For Eastern Christians, Fasting is a common occurrence. The Roman Catholic is expected to abstain from meat every Friday (with a couple exceptions), and to fast on Ash Wednesday and Good Friday. A fast for the Roman Catholic is 1 meal and two snacks that together would not equal a full meal. They are encouraged to do extra penances during Lent (and some do it during advent) but it isn’t required. The attitude I’ve experienced from Romans regarding fasting is that they do the requirements. There seems to be a hostile attitude to those who go above or below the norm. To go above is to be sanctimonious to some, to go below is to be in violation of Canon Law, thus putting them into mortal sin.

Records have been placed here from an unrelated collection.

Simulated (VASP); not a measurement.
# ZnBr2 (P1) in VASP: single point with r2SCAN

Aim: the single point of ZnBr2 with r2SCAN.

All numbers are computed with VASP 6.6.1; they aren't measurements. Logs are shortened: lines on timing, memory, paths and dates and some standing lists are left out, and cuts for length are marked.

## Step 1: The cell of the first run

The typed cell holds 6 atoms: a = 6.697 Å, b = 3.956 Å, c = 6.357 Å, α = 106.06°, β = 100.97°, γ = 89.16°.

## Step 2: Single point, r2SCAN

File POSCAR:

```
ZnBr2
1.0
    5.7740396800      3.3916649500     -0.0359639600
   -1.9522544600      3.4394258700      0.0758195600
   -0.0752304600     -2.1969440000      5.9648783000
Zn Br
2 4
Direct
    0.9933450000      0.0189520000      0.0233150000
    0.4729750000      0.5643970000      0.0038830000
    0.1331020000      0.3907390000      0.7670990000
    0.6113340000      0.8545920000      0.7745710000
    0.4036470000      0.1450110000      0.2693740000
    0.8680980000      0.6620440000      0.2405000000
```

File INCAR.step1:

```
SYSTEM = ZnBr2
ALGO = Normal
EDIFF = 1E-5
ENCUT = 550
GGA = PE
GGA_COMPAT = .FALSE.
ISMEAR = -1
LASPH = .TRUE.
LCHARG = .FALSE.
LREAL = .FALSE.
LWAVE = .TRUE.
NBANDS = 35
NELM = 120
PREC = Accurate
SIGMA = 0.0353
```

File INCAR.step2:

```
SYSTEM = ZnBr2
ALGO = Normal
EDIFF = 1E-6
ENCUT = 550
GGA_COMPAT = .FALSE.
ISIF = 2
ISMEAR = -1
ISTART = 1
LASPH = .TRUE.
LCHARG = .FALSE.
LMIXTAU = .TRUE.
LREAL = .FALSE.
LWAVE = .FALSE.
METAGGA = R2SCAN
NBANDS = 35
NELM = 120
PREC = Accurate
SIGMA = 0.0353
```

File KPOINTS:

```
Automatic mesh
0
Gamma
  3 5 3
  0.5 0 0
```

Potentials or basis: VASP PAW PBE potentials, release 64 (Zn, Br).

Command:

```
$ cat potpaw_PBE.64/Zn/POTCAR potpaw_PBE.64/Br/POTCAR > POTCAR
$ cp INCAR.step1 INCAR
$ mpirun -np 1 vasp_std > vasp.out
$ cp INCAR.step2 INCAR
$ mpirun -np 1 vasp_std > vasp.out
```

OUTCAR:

Now, let’s look at the Eastern Orthodox. They are required to fast every Wednesday and Friday as provided by Chapter 32 and 33 of the Typikon. In addition, there are 4 fast seasons. A fast varies depending on the nature of the day it occurs on. The Strict Fast prohibits meat, dairy, wine, oil, fish, and requires one to not eat until the 9th hour (that is to say 3 P.M.). Then there are days when oil and wine are permitted. Then there are days when fish, oil, and wine are permitted. Then, there is a week known as cheesefare week when everything, except meat, is permitted. But as for the legal requirements, it differs from Church to Church. The typikon is viewed as a guideline on how to fast and fasting rules are developed for each individual by their spiritual father. The Greeks say fasting is required but there is no sin if you don’t fast, however, you may not partake of communion the following Sunday. The Russians say, you must fast if you want to go to communion, and if you don’t fast, you have also committed a sin and must go to confession.
Eastern Catholics, however, have a different view. We still maintain the same guidelines provided in the Typikon. However, they are not mandatory, but rather strongly encouraged. What is mandatory (using the Ruthenian Rite for an example) is fasting from meat every Friday of the year with the exception of the four fast-free weeks. On the first day of Lent and on Good Friday, Cheese and Meat is abstained from. Also, Wednesday and Fridays during the fast are days of abstinence from meat. So we have the minimums and the guidelines, and most people usually hit somewhere in-between.
In my opinion, having the ability to fast according to one’s ability is one of the greatest strengths of our church. It changes fasting from a legal observance to an observance of love. Love for God. There are many reasons why we fast, which I explained in a prior post, and if we fast earnestly and for the right reasons, we will have ourselves a tool to pull us into heaven. A sword is sharpened by grinding it against stone; metal is purified by heating it to extreme temperatures and scraping the impurities off the top (repeatedly). Fasting is how we sharpen our ability to combat sin, and through fasting, we purify our souls.